Note: Migration doesn’t work yet on iPhones and iPads. You’ll need a Mac to do the heavy lifting, then your migrated notes will sync across all platforms including the web. With that in mind, let’s get started.

Install Evernote for Mac from the Mac App Store if you haven’t already. You can download it here.

Evernote Mac App Store

Log in to Evernote, but first click the ‘Sign in’ option as ‘Create an account’ deceptively defaults on launch.

Evernote Mac

Let all your notes sync in (you’ll know they’re finished loading in when the spinner next to your email address in the top left stops spinning), then look around and decide which notes you want to migrate. By default, you view all your notes across different notebooks together.

Evernote notes

To migrate everything all at once, click ‘Edit’ at the top of your screen while you’re in Evernote, then click ‘Select All’ to pick all of your entries for exporting. This makes bulk migration easier, but Evernote includes some notes of their own from time to time (which might be why people are migrating) so you might want to be more selective. If you’re like me and just have a few entries, you can hold the Command (⌘) key and click each note individually.

Evernote Mac

Optionally, you can view your notes in separate collections by clicking the ‘Notebooks’ section on the left side. This lets you choose which collections you want to export. However, you can only select one notebook at a time.

Evernote Notebooks

Once you’ve chosen which notes or notebooks to export, the export process is very easy. While you’re in Evernote, click ‘File’ at the top of your screen, then click the ‘Export Notes…’ option.

Evernote Export

Next you’ll see a menu with a few options like what you want to name your Evernote export file, where you want to save it, and which file type it will use. The default ‘My Notes’ filename is fine, I chose Desktop as the save location to make finding it later easier, and we’ll use the ‘Evernote XML Format (.enex)’ for this.

Evernote file

Once you hit ‘Save’ and see the ‘Export complete.’ dialog, click ‘OK’ and verify that you now have a file on your desktop or wherever you picked to save it called ‘My Notes.enex’.

Evernote export file

Now you’re finished with Evernote and can close the app. Next, launch Notes and click ‘File’ at the top of your screen, then click the ‘Import Notes…’ option. Remember, this requires OS X 10.11.4 or later.

Notes import

This will bring up a new window that lets you select the .enex file we exported earlier. Choose the ‘My Notes.enex’ file, then click the ‘Import’ button to start the importing process. You may see a prompt with a warning that your notes “may look different in Notes”, then select ‘Import Notes’ to go forward. Remember, your data is still in Evernote at this point if anything goes wrong.

Notes import

Finally, Notes will migrate your data in and file your notes from Evernote into a nearly created Imported Notes folder. Look around and make sure everything looks correct, then you can move your migrated notes into their own folders if you prefer.

Notes migrated

And that’s it! For me, the only data I had left in Evernote was from the defunct Evernote Food app where I briefly journaled my favorite meals, but I hadn’t bothered to try more complicated migration methods in the past. The new import option on OS X 10.11.4 makes migrating notes from Evernote to Apple Notes much simpler than previous workarounds, and all of the dates and formatting for my entries remained intact.

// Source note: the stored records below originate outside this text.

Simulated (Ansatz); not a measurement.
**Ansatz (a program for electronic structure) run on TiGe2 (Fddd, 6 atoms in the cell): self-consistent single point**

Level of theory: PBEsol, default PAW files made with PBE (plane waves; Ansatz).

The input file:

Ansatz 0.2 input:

Ideally, a similar migration on iPhones and iPads would help even more users make the switch, but this new method works effectively for users with access to a Mac and iCloud pushes the data to Notes on iOS and the web as well.

If you’re completely satisfied with Apple Notes and no longer need Evernote, you can even delete your data there, deactivate your account, and request that your email be removed from their system for good using these instructions.

The software update also adds password-protected notes to the Apple Notes app on OS X and iOS, with Touch ID devices even having the option to use the fingerprint sensor to unlock entries. Currently in developer and public betas, these new features will likely be available to all users next month.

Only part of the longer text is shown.